Actually, this might end up being an almost reasonable, if banal and predictable, lame sequel to Taxi Driver. I could almost see this kind of story being made. Oh well: I tried to make it silly and stupid enough to be funny, but like Travis Bickle, I guess I was sidetracked by things beyond my control. (But you know, what might make a decent story for a Taxi Driver sequel would be to have a middle-aged Travis Bickle work as a livery cab or limo driver, and he gets hired to be a driver for some Wall St. investment firm that screws a bunch of people out of their retirement, and Travis sees this affect and devastate people while the bankers live it up in the lap of luxury, so he decides to make them pay for it, using his job with the firm as a way to get into the building, etc. That might work pretty well, and remain in character with the previous movie. Except that in this case, Travis would become a folk hero, rather than the psychotic sociopath he really is. And that might be a dangerous example to set.)

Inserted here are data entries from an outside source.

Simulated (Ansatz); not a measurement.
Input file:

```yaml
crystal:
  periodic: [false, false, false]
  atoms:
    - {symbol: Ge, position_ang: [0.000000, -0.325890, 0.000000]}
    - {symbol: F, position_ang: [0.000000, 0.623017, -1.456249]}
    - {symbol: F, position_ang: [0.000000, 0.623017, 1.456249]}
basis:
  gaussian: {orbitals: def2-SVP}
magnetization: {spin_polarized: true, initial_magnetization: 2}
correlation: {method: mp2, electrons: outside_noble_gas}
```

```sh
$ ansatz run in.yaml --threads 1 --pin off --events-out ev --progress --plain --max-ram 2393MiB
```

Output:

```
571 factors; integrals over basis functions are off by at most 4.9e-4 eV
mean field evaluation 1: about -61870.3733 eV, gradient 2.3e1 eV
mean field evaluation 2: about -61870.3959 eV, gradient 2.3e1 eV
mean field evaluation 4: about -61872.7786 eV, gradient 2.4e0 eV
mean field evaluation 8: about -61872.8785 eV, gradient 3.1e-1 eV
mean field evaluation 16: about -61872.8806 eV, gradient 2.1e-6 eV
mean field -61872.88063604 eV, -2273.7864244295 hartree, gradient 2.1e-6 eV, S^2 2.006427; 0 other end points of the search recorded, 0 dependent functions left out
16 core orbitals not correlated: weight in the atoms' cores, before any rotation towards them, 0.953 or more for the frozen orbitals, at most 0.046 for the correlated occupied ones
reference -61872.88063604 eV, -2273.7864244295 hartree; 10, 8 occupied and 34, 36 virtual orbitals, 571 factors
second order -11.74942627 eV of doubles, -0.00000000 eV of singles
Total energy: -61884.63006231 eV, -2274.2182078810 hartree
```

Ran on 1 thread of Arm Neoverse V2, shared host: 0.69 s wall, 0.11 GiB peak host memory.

(BTW: One of the things for me that makes Taxi Driver so great is how Travis claims in writing before the assassination attempt on Senator Palpatine, um, I mean, uh, Palantine, that this is his destiny, and everything has been leading up to this. Then, when he goes to do it, he’s chased off by the Secret Service guys, he runs away, and then his life takes an entirely new sidetracked track (forgetting all about his so-called destiny), whereupon he’s declared a “hero”. This really shows how lives can change in an instant by some unexpected occurrence, and how we can sometimes be just moved around by things completely beyond our control despite our most insistently stubborn efforts. And villains can become heroes, and vice versa, sometimes just by accident. That rings so true, especially in this world full of people saying: “You can be anything you want to be.” With a lot of luck, hard work and talent, maybe you can be anything you want to be; but it’s certainly not guaranteed, no matter what people say.)

Also, I find it odd that John Hinkley said he shot President Reagan to impress Jodie Foster, when Travis Bickle clearly intended to shoot Senator Palantine to impress Cybill Shepherd. So shouldn’t he have said he was trying to impress Cybill Shephard? If he wanted to impress Jodie Foster, wouldn’t it have made more sense to try to shoot a pimp? I mean, if we’re talking about Taxi Driver as being the motivating factor here. But you know, he was found not guilty by reason of insanity, so maybe he didn’t follow the plot so well. In fact, and I haven’t thought of this before right now, maybe if he had shown correct logic according to the movie’s plot, he would have been found guilty, and by mixing up the characters and so forth, perhaps Hinckley was able to pull the wool over the jury’s eyes (or at least his legal team may have). Who knows?